January 24th, 2006 by Chuck Sharp

Keyboard Shortcuts - Recap & Custom Hotkeys

If you aren’t familiar with selecting, cutting, and pasting text, using the keyboard, or navigating around windows without a mouse, learn how. Once you get that, you can go for the advanced shortcuts.

After getting familiar and comfortable with those, you can start creating your own shortcuts using free software. The free program that’s the rave right now, and that I like alot, is Qliner hotkeys. To install the hotkeys software, download the zip file, unzip it to a folder (I use 7-zip, a free and incredible program for zip file management), and then run the setup.exe program. ** One note: if you have a Windows key (the flag key between the Control and Alt keys), you might want to un-check the option in the installation setup screens that lets you use the Caps Lock key as a Windows key.

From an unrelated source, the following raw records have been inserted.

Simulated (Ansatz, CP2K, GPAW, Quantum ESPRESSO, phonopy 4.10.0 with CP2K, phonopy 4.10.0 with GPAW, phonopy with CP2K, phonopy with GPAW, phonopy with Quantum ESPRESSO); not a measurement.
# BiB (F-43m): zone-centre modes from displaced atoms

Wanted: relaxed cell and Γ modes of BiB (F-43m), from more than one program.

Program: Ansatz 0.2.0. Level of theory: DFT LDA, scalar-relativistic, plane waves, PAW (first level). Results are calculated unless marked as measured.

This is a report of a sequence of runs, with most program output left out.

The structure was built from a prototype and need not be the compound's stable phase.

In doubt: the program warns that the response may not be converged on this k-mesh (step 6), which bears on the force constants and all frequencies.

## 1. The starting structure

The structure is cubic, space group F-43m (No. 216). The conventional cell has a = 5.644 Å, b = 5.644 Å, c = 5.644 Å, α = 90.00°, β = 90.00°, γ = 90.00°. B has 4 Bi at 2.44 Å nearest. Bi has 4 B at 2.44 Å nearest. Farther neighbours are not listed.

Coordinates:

Once hotkeys is installed, it will begin running. Here’s the most important and coolest part of this program: if you hold down the Windows key for several seconds, a keyboard picture comes up that shows you all the Windows + shortcuts that exist. It’s a cheatsheet!

To make your own hotkey shortcut, bring up the keyboard map by holding down the Windows key, and while the map is up (keep pressing the Windows key), right-click your mouse on the key you want to assign a shortcut to. Then, click the “New Hotkey” menu item. Click on the “Browse” button, and then go look for your program to assign. Usually, you’ll find your program in C:\Program Files\the product, company, or program’s folder. Select the program, hit Ok, and you can use Windows + [assigned key] to access your program! This also appears to work with folders.

Mouse basics

The right mouse button

In just about every text field/box, word-processing document, web browser, or other application, clicking the right mouse button on that field or application’s content will bring up a menu. This menu is called the context menu, and it can also be opened by pressing the context key on your keyboard (looks like a mouse and a menu next to the right Control key). It’s called the context menu because it brings up a menu of possible actions that depend on what you’re doing. For instance, if you’re in MS Word and you click the right button while the mouse cursor is in the document area of the screen, you’ll get a menu that lets you cut, copy, paste, and format the font and paragraph, among some other options. If you’re in Internet Explorer or Firefox, the right mouse button on a web page will bring up a menu that has the “Back” and “Forward” commands, along with many others.

You can also right-click just about any object in Windows, like a desktop icon, a file or folder in Windows Explorer, the taskbar, programs listed in the taskbar, etc. Play around, you’ll probably find some useful commands in those menus.

The scroll wheel

Almost all new mice (mouses? meeses?) today have a wheel between the left and right button. In any window on you screen where there is a scrollbar that you can use to move to different parts of a document, such as a web page, you can roll the mouse wheel backward and forward to scroll instead. It’s such a tiny thing, but it’s so amazingly useful. Once you start using the scroll wheel, you’ll never look back.

You can also click the scroll wheel down like a mouse button. If you do that in a scrollable area, like a web page, you’ll see a circle on your screen show up with arrows in it. Until you click any mouse button again, your document will scroll around as you move your mouse cursor up and down. I don’t use this feature as much, but it’s there if you need it.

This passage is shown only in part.